This mechanism called ‘completing’ is the most important of all functions of consciousness. Without it, the world would be meaningless. I glance across the room and see something lying under the table; for a moment I cannot decide what it is. Then I realise it is a child’s toy seen from an odd angle. I have ‘completed’ it.

Consider what happens if I come home from a long journey. I am delighted to be back in my own sitting room. I pour myself a glass of wine, toss a log on the fire, put my feet on the footstool and sigh with contentment. The room is somehow realler to me than usual. Why? Am I not ‘completing’ it in the same way as usual?

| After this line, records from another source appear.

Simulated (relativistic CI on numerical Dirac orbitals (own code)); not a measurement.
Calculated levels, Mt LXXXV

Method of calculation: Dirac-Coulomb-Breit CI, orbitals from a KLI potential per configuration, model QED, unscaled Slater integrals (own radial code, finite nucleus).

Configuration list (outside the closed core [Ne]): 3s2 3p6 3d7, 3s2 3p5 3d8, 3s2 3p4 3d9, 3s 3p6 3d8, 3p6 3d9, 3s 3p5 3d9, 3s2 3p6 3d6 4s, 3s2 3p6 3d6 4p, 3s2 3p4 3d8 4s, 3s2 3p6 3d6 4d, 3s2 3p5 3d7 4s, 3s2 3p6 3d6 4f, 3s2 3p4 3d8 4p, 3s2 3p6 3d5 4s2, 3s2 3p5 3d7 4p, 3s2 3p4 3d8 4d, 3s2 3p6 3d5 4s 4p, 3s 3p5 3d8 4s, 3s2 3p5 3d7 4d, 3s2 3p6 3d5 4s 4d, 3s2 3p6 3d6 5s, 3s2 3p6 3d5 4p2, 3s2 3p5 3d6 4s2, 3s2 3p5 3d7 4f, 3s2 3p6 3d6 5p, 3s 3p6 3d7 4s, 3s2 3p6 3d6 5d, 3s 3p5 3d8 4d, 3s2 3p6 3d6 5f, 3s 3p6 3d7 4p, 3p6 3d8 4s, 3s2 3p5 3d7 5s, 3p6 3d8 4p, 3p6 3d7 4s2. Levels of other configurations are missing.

Not quite. Because I am pleased to be home, I am paying more attention to everything, putting more energy into perception. The result is that I am actually seeing more. That sounds absurd – surely I am seeing the same room I always see? But no. Because my mind is more awake, I notice that my wife has changed the curtains, that the lampshade is lopsided, that one of my children has left his shoes where someone can fall over them… On a normal evening, I notice none of these things; my perception limits itself to a few crude basic facts, like a simple sketch. Because I am wide awake, my mind has added all kinds of new details to the sketch.

The reason I enjoy setting out on holiday is that the sketch becomes far richer than usual, more detailed. I am ‘completing’ perception with more care and attention.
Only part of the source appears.